Site Reliability Engineer
- Pasig, PhilippinesOrtigas Center, Pasig, Metro Manila, Philippines, Pasig, Metro Manila, PhilippinesPasigMetro ManilaPhilippines
- Full time
Site Reliability Engineer (SRE) is an engineering discipline that combines software and systems engineering to build and run production systems. SRE ensures that August 99’s services—both our internally critical and our externally-visible systems, e.g. GitLab/developer tooling and hosted client sites—have reliability and uptime appropriate to users' needs and a fast rate of improvement while keeping an ever-watchful eye on capacity and performance.
- Engage in and improve the whole lifecycle of services—from inception and design, through deployment, operation and refinement.
- Install new / rebuild existing servers and configure hardware, services, settings, directories, storage, etc. in accordance with standards and project/operational requirements.
- Perform daily system monitoring, verifying the integrity and availability of all hardware, server resources, systems and key processes, reviewing system and application logs, and verifying completion of scheduled jobs such as backups.
- Perform regular security monitoring to identify any possible intrusions.
- Regularly work on improving August 99’s security practices, including:
- Recommending new technologies to improve threat assessment and mitigation.
- Assisting in the migration to new technologies.

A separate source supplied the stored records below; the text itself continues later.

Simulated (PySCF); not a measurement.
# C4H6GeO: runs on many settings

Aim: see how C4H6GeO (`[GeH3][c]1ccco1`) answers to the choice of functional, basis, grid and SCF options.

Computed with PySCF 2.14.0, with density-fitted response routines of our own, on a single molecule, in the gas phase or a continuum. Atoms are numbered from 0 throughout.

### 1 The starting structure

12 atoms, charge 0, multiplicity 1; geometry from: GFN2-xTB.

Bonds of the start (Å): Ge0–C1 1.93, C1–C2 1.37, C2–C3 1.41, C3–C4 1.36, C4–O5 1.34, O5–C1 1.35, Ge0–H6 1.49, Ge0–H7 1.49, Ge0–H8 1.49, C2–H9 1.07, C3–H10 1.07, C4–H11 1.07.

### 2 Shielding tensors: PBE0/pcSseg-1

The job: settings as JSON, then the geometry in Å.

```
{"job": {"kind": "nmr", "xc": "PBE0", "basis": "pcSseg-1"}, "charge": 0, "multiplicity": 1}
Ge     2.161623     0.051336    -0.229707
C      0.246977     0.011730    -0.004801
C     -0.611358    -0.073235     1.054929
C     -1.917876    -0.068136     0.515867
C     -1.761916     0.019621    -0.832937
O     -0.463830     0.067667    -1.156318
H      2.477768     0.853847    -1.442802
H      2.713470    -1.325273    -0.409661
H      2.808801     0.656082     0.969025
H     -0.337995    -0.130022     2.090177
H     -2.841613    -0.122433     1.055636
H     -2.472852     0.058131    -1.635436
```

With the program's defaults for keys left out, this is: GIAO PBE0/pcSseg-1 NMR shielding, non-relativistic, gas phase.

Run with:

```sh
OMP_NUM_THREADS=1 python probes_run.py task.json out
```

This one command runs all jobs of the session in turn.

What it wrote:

- Assisting coworkers with infosec best practices to ensure cross-coverage within the team
- Practice sustainable incident response and blameless postmortems.
- Perform ongoing performance tuning and resource optimization as required.
- Apply OS patches and upgrades on a regular basis, and upgrade administrative tools and utilities. Configure / add new services as necessary.
- Develop and maintain installation and configuration procedures, especially related to automation.
- Design, develop, troubleshoot and debug software programs for databases, applications, tools, networks etc.
- As a member of the site reliability and IT team, you will assist in defining and developing software for tasks associated with the developing, debugging or designing of software applications or operating systems.
- Provide technical leadership to other software developers.
- Specify, design and implement modest changes to existing software architecture to meet changing needs.
- Analyze system and software security and change procedures or code when necessary.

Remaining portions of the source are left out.